When it moves, any one of those could be the reason.
At smaller spend levels you can eyeball it and get away with it. But as your account scales, that single number gets harder to act on, and the gap between what ACOS shows and what’s driving it starts to cost you.
Why ACOS is a trailing indicator, not a signal
ACOS tells you what already happened. It doesn’t tell you why, or what to do about it. That distinction sounds obvious until you’re staring at a number that’s climbed 10 points in a week and you’re not sure whether to act, or where to even start.
Two accounts from Amazon seller threads on Reddit show what this looks like in practice:
Account A: Home renovation seller, 40% ACOS
- 85% of sales driven by PPC
- ACOS hovering at 40%, eating all margin
- Every expert they consulted said to spend more to scale
When they actually dug in, the problem wasn’t bids, but targeting.
Broad keywords were pulling in B2C window shoppers who browsed and left. The product, home renovation supplies, had a natural B2B audience.
They needed to target contractors and pros buying in bulk, with significantly higher order values.
Once they restructured campaigns toward that buyer segment and cut every keyword that hadn’t converted in 30 days, the results changed.
ACOS dropped from 40% to 29% and ad sales rose 43% with identical spend.
If they’d just reacted to the ACOS number, the percentage might have improved and the real problem would have stayed invisible.

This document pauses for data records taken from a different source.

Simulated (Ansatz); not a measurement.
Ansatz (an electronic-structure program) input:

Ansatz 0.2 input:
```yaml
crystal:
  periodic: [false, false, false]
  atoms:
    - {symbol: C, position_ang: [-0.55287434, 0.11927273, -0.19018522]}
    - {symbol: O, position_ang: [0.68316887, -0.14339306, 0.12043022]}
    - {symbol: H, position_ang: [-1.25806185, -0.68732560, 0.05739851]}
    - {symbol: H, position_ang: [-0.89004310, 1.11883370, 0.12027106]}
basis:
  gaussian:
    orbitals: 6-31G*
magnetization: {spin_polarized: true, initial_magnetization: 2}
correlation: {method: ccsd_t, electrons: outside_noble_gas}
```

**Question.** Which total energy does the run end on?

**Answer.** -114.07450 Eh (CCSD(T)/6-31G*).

Account B: Scaled account, $316k in ad spend, 15.9% ACOS
- $1.9M in ad sales from PPC alone
- Managing ACOS at this level required a different approach entirely
What they tracked instead was placement behavior. If top-of-search impressions fell, bids went up. If product page impressions climbed without a corresponding sales lift, they looked at traffic quality, not just the ACOS readout.
The percentage wasn’t the signal, where the impressions were going was.
How to optimize Amazon Ads without relying on ACOS alone
The fix isn’t to stop using ACOS. It’s to stop treating it as the only condition that matters before a bid changes. That’s where you need conditional logic; rules that only trigger when a specific set of things are true at the same time.
Optmyzr’s Rule Engine does exactly that. You define the conditions, set the action, and choose whether to review suggestions manually or let it run on a schedule.
For those new to it, think of it as: if these conditions are met → then take this action.
Here’s an example of what a custom Rule Engine strategy can look like.
Before a single bid increases here, four things have to be true simultaneously:
- ACOS is below the campaign’s target
- Orders in the last 14 days are above 5
- A custom campaign attribute called “Good Perf. KWs On” is set to TRUE.
*This is a campaign-level label you configure in your account to flag campaigns where good-performing keywords are active and eligible for bid increases.*
ACOS is one input, not the trigger, and the rule only fires when all conditions are met.
Notice the “Exclude recent changes — Last 7 Days” checkbox too. If a bid was already adjusted recently, the rule won’t fire again immediately.
That one setting breaks the overcorrection cycle advertisers often get stuck in.
However, the bid rule is one piece. ACOS gets distorted upstream too, by the wrong search terms and by budget constraints that cut your data short.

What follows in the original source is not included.